Checking lots of URLs with curl

Posted 2 April 2022

I’ve been rejigging some stuff on the site recently – moving the hosting, turning off my old web server, updating DNS records – and I wanted a quick way to check I hadn’t broken anything. To help me out, I wrote a short shell script using curl to check a bunch of URLs on the site, and see that they were working correctly.

Checking a single URL

This curl command will check a single URL, and print the HTTP status code:

curl \
    --output /dev/null \
    --silent \
    --write-out "%{http_code}" \
    "https://alexwlchan.net"

You might also know this as curl -o /dev/null -s -w "%{http_code}", but in scripts or teaching examples I always prefer to use the long version of flag names – they tend to be more readable, and they’re easier to look up if you don’t know what they do.

We can capture the printed status code, and check if it’s a 200 OK:

STATUS_CODE=$(curl \
    --output /dev/null \
    --silent \
    --write-out "%{http_code}" \
    "https://alexwlchan.net")

if (( STATUS_CODE == 200 ))
then
  echo "Website is up!"
else
  echo "Website is down!  Expected 200, got $STATUS_CODE"
fi

The double brackets are an example of bash’s arithmetic evaluation. Normally bash variables are strings, but this forces bash to treat the variables as numbers. A regular bash comparison would be fine – if [[ "$STATUS_CODE" = "200" ]] – but I find the arithmetic version a bit easier to read.

Checking multiple URLs

I started with a text file that defines the URLs I wanted to check. It’s a pretty simple format, with newlines and #-prefixed comments to keep it organised:

# Some pages that definitely shouldn't break!
/
/articles/
/contact/

# A page that doesn't exist, to illustrate what errors look like
/does-not-exist/

# Examples of articles
/2022/02/two-twitter-cards/
/2021/03/inner-outer-strokes-svg/

# This is mounted in a slightly funky way using a Netlify redirect proxy
/ideas-for-inclusive-events/

Note that these are URL paths, rather than full URLs – this is so I could check the same set of URLs against the live site, a local build, or a staging site like a Netlify Deploy Preview.

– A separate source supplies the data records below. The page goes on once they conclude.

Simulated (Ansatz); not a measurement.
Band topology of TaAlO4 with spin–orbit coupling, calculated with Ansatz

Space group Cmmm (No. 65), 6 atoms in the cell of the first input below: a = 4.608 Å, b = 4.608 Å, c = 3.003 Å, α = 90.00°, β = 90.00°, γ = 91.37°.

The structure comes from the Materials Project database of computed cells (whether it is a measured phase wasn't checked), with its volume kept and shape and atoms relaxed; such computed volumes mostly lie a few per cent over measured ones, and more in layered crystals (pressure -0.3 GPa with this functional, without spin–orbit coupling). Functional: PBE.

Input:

This is what the shell script looks like:

BASE_URL="${BASE_URL:-https://alexwlchan.net}"

ERRORS=0

for path in $(grep ^/ paths_to_check.txt)
do
  url="$BASE_URL$path"
  echo -n "Checking $url... "

  STATUS_CODE=$(curl \
      --output /dev/null \
      --silent \
      --write-out "%{http_code}" \
      "$url")

  if (( STATUS_CODE == 200 ))
  then
    echo "$STATUS_CODE"
  else
    echo -e "\033[0;31m$STATUS_CODE !!!\033[m"
    ERRORS=$(( ERRORS + 1 ))
  fi
done

if (( ERRORS != 0 ))
then
  echo -e "\033[0;31m!!! Errors checking URLs!\033[m"
  exit 1
fi

First I’m setting the base URL which will be prepended to the paths. The ${BASE_URL:-https://alexwlchan.net} sets a default value using shell parameter expansion. If I set a BASE_URL environment variable, that will be prepended to all the paths; if I don’t, it uses the URL of my live site as a default value.

The grep ^/ looks for lines that start with a /, which filters out empty lines and comments.

The echo -n prints the URL without a newline. This means that when we print the status code further down in the script, the status code appears on the same line as the URL. This is what the output looks like:

Checking https://alexwlchan.net/... 200
Checking https://alexwlchan.net/articles/... 200
Checking https://alexwlchan.net/contact/... 200
Checking https://alexwlchan.net/does-not-exist/... 404 !!!

I’m printing the URL before I call curl, so that if something goes wrong I can easily see what URL was being checked at the time – rather than guessing about what I think curl was checking.

If the status code is bad, it prints a warning for that URL and uses arithmetic expansion to increment the ERRORS variable. The \033[0;31m…\033[m is using ANSI escape codes to print red text in my terminal, and those escape codes are enabled with echo -e.

In an earlier version of this script, I had it fail as soon as it found a broken URL. I changed this to count errors in ERRORS so I could see every URL that was failing, rather than just the first.

Why curl?

There are lots of ways you could solve this problem, so why did I pick bash and curl?

I picked them because I already had them both installed, and they’re installed on a lot of systems. Whether it’s a family member’s computer or a fresh EC2 instance, I like to work with the built-in tools as much as I can. It means I can get started immediately, and I don’t have to worry about breaking somebody else’s system. If I log on to a random computer in 2022, I can be fairly sure bash and curl will be available.

My own computer is heavily customised and has a lot of extra tools installed, but I think the ability to log into a random system and do useful work is a valuable skill. Writing this script was a good opportunity to practice.